I did not want to start a commentary on Amos. I struggled with it for a few months until I felt that I might as well break my studying 'fast' and look into the prophet's message for the people of his day.
I wouldn't say that I was running away from doing what I felt God wanted me to do, but I did joke to a good friend of mine that we were shortly to go on a Whale Watch trip and I was just a little tentative about it, seeing as I remembered what had happened to Jonah. If it had happened to him, what was likely to happen to me?
Fortunately, the sharks we saw were more impressive than the minkes that stayed well away from the boat - even so, it made me think.
Amos is not a book that I find enjoyable - even though I seem to be inexplicably drawn to it. It's not a book I turn to with eagerness and abandon wondering what fresh revelation I might get that might inspire His people. Rather, it's a book I drag my heels over, knowing that the words of an angry God are directed just as much at the people of Amos' day as they are now at God's people in the present for we do the same things, commit the same sins and refuse to obey God's same voice that calls to us down the years.
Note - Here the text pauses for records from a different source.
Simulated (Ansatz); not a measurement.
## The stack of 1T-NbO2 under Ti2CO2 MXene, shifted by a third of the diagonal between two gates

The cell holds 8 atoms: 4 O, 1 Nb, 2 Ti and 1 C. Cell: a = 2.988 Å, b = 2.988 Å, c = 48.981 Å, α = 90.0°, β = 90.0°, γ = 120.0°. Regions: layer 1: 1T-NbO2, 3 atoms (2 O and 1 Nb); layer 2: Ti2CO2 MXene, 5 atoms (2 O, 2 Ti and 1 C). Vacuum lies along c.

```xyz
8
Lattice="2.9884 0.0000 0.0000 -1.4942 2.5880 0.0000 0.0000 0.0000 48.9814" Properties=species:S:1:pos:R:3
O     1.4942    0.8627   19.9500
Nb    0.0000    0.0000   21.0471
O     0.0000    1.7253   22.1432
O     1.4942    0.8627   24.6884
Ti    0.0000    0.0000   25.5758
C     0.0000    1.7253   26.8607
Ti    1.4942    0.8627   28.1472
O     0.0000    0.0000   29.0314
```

Now that I've finished the work, I must thank Pavel, a friend of mine in Tennesee, who spent time reading these pages before they were uploaded to the web site. Although most of my experience of the application of Amos' message to today's Church lies a number of years ago, he was able to, unwittingly at times, relate incidents as they were occurring in his own life that confirmed to me that the traits were all just as prevalent today as when I'd first noticed them.